A book written from the perspective of God that offers a new, tongue-in-cheek perspective on the Bible is making the rounds this holiday season.
Written by former Daily Show head writer David Javerbaum, The Last Testament: a Memoir by God argues, among much else, that mankind was indeed created by Adam and Steve and that Adolf Hitler was a rather convincing speaker.
The book’s form is modeled after the Bible, complete with short verses and chapters with titles like “Againesis,” “Semiticus” and “Koranicles.”
“The Last Testament” is an irreverent look at Judaism, Christianity and Islam, sparing no religion, or religious leaders, any barbs.
Regarding evangelist Joel Osteen, Javerbaum (as God) reminds the reader He sees and knows everything.
"Note that I do not say he has committed homosexual acts, for that could be shown to be demonstrably true or false; I simply say, that in the secret recesses of his heart, Joel Osteen yearns for the tender touch of another man," according to Againesis, Chapter 14, Verse 20, in the book.
“The Last Testament” declares that Jesus had a sister: Kathy.
Critics say the book is best taken in small doses and with a healthy grain of salt. This book is not for the easily offended, or who find religious humor blasphemous.
Javerbaum pokes fun at the Old Testament’s tendency to indulge in long lists of names and places, claiming a passage in the King James Bible listing a family lineage was really just God coughing up phlegm.

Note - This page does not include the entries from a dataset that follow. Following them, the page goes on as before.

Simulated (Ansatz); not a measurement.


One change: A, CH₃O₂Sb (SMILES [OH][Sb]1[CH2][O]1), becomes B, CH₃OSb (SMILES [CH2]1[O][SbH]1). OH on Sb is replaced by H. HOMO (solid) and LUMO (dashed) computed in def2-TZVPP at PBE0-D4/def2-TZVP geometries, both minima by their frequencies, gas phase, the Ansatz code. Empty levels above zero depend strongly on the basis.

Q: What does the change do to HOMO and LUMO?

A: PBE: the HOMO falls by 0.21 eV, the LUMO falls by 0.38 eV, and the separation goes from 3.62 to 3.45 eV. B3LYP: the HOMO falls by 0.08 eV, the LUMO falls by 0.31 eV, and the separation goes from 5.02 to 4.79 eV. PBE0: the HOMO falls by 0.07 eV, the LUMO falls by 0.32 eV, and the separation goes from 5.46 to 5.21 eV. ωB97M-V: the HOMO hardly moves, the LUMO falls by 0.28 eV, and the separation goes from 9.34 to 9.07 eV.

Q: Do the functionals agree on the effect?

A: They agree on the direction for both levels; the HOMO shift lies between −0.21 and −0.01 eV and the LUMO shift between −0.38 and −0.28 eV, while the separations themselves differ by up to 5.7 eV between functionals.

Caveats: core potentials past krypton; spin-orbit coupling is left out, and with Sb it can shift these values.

The book references Hitler and the Holocaust, with God claiming “Hitler had ‘it.’”
Biblical figures are the source of some good-natured jokes as well. After a passage where God proclaims his love for musical theater, He references a Broadway classic.
“I love Joseph and the Amazing Technicolor Dreamcoat; I love it far more than I loved either Joseph or his amazing Technicolor dreamcoat.”
The book hits on celebrities, religious leaders, Biblical figures, arcane Biblical passages and more – all in jest. The New York Times Book Review assures readers that some – perhaps many – will be offended by the book, but that it fulfills its promise to appeal to the religious comedy niche with dry, well-crafted humor.